This fortnight, contributors Mark Hodgkinson, Nick McCarvel and Courtney Nguyen will bring us some daily flavor from Wimbledon. Check in every day...
WTA Staff

LONDON, England - Amongst the quiet, leafy confines of the All England Club there's a little tennis tournament happening. The players will tell you it is the most prestigious tournament on the 11-month calendar, not only because of its history - it is the oldest of the four majors - but also because it is, quite simply, the most difficult one to win.

But Wimbledon feels different this year. Listen in on conversations around the grounds and they're less about debating draw sheets and more about debating penalty shots and more about analyzing lineups. See, 5,500 miles away there's another tournament happening. It too involves a long list of nations and it too involves well-manicured (hopefully, anyway) grass. There's no denying that the World Cup has stolen its share of the sporting spotlight over the last few weeks and the tennis community is not immune.

Caroline Wozniacki, who prides herself a big Liverpool supporter during the regular soccer season, is tracking the action too. Wozniacki is a woman without a country because Denmark failed to qualify. "I don't really have a favorite team this year," she said. "I'm kind of going game by game and seeing who I support."

Then there's Victoria Azarenka. Belarus didn't qualify for the World Cup but she's thrown her support over to Lionel Messi's Argentina, even painting her nails with the Argentinian flag. "Why not?" she said when asked why she sided with Argentina. "Because I've been a supporter of Argentina for the last three World Cups. They even have pictures of me wearing an Argentina shirt from 2010. I love Messi. I think he's one of the greatest players of all time. He's so little, so cute."

And if you really want to get into the spirit, follow Andrea Petkovic on Twitter. She's been live-tweeting the matches non-stop with great wit and humor since the tournament began. When I spoke with her at the WTA Pre-Wimbledon Party presented by Dubai Duty Free at Kensington Roof Gardens last week she told me the World Cup had provided order to her life. "I'm planning my evenings around World Cup," Petkovic told me. "I make sure I get everything I have to do finished by the evening so I can sit down and watch the game. My life just makes complete sense now."

Of course, not everyone is swept up in World Cup fever. Ana Ivanovic doesn't fancy herself much of a soccer fan and the young Americans are trying their best but the game still escapes them. Asked whether she stayed up late to watch the US lose to Portugal on Sunday night, Stephens said no. "Someone scored in the last three seconds and it wasn't the US so that's what I do know."

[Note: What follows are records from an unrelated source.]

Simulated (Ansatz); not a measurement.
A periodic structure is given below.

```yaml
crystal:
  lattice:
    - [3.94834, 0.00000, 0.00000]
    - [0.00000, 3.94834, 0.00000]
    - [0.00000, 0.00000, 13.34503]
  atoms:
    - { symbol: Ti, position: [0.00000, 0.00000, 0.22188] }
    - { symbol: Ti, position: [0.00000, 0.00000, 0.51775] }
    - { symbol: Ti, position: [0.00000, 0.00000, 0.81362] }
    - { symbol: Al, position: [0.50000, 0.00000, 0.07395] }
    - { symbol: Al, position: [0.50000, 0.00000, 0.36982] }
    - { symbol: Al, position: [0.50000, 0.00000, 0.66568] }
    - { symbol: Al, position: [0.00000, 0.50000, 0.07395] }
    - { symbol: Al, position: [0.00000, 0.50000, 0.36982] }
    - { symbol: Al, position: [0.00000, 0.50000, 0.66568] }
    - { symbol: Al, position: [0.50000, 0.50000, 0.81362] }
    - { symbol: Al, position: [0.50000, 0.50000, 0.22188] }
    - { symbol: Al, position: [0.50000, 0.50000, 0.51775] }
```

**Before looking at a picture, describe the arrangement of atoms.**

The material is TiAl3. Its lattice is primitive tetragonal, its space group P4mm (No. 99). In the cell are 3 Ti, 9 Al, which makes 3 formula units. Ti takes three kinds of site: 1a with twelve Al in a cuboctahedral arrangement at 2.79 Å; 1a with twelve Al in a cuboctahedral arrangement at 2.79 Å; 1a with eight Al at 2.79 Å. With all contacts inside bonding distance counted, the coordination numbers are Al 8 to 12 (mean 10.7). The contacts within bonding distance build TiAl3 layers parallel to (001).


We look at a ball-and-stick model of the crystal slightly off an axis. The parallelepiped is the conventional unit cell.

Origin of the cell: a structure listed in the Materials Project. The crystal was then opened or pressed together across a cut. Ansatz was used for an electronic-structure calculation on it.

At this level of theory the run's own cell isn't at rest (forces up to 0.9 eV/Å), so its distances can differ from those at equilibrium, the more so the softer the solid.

Madison Keys was at a loss, too. "There are a couple of times where I just don't understand what's going on," she said. "I'm just like, 'Wait, why does he have a free kick? Why is the other guy rolling on the ground? No one touched him!'"

But even in the midst of one of the biggest tournaments of the year, athletes are athletes. They just love to see top level competition, regardless of the sport.